Sunday, June 04, 2006

Connect The Dots

Three crack Toronto Star reporters demonstrate that they can't find their butts in the dark with both hands, a flashlight and a GPS:

In investigators' offices, an intricate graph plotting the links between the 17 men and teens charged with being members of a homegrown terrorist cell covers at least one wall. And still, says a source, it is difficult to find a common denominator.


....

RCMP Assistant Commissioner Mike McDonell said yesterday the suspects are all Canadian residents and the majority are citizens. "They represent the broad strata of our community. Some are students, some are employed, some are unemployed," he said.

"Some are actually recruited. Going out and looking for marginalized youth, if we can call it that, and other ones it's common association within a community."
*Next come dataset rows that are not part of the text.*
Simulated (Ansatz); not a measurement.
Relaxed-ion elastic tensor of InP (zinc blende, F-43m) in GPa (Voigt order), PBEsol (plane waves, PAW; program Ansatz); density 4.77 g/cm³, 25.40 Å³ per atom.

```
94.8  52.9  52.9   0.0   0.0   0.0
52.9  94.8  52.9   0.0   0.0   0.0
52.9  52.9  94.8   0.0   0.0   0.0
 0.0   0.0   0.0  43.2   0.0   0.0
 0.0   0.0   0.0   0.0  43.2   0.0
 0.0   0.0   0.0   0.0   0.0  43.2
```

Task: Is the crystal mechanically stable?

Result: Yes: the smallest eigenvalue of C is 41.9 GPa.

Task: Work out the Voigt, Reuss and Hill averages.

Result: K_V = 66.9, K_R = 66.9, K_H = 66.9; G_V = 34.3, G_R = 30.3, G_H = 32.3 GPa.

Maybe this list of names will help. But since this is the Toronto Star we're talking about, it probably won't.

6 comments:

Anonymous said...

its so clear, read the names . . . . obviously ex Leafs pissed at not making the playoffs & taking revenge on Torontp

Anonymous said...

...i know this kind of complex thinking is difficult for people like you but i'll try again, being homosexual doesn't make you a pedophile and being muslim doesn't make you a terrorist.

Anonymous said...

It may be true that being a Muslim does not make you a terrorist, but it very much seems that being a terrorist gives you an extremely high probability of being a Muslim. Further, the article refers to a difficulty in finding common factors, not absolute causes. Did the authors spend any energy at all exploring whether or not the people in question shared a common religion? I don't have a crack research squad at my beck and call like those professional journalists at the TStar, but to my amateurs eye other common factors are that they are all male, almost all young, and all or most are either immigrants or sons of immigrants. None of these things are unique to these terrorists, but they are common factors and they are reasonable subjects for discussion and the fact that the authors cannot spot those while supposedly searching for common factors suggests to me that they have some agenda other than a dispassionate search for the truth.

Dag said...

We meet in Vancouver each Thursday evening at the public library in the atrium from 7-9:00 pm to discuss the nature of Islam and jihad. To find us, look for the people wearing blue scarves or kerchiefs.

We meet to talk and exchange ideas, but mostly we meet so others will know that we can indeed speak in public and say the unsayable. We say Islam is a fascist poligion that is innately violent and fascistic. Join us if you will.

My name is Dag.

J0hnnyB said...

Uh, the Star has had the best coverage of the terror plot, bar none. Count how many references to the Star you find in other media and blogs.

Loyalist said...

Johnny B:

Quantity does not equal quality.

Except for Rosie DiManno's op-ed, the general editorial tone of the Star has been the usual handwringing, self-flagellation and spouting of pious multicultural platitudes.